How would you find the height of objects given an image? - image-processing

This isn't exactly a programming question exactly. I just want to know what your approach would be to a common problem in Digital image processing.
Let's say you have an image of a few trees in say jpg format. How would you go about finding the heights of each of these trees? The photo is the only input you have.
I want to know the approaches you have not to code. So it doesn't matter if your answers are vague, or non DIP-ish.
Small correction :
The height need not be the actual height of the tree. The height can be taken to any scale. But should be consistent to all objects in the pic.

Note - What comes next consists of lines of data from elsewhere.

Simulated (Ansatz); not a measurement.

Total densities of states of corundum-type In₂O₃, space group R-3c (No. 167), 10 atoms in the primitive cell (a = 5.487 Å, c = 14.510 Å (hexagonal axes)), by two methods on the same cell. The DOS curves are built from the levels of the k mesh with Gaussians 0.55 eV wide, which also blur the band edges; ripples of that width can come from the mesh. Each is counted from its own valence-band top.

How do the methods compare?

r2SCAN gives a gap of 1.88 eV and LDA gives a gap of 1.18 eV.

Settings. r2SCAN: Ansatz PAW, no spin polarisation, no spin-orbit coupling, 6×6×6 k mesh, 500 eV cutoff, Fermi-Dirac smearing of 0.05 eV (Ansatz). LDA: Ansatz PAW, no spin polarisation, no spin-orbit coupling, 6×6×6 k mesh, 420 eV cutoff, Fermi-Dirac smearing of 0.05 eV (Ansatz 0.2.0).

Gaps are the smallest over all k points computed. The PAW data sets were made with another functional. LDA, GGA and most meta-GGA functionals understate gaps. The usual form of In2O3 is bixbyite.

Yes it is possible. What you are describing has an entire industry around it, called Photogrammetry

There is a fair amount of computer vision research in this area. Assuming you don't know the camera constraints, you'll have to make assumptions about the scene and camera to determine the heights up to a scale factor. Note that without camera constraints or a reference height in the image it is impossible to tell the difference between a tall tree photographed from a distance or a short tree photographed up close. A great start is the Single View Metrology work by Criminisi.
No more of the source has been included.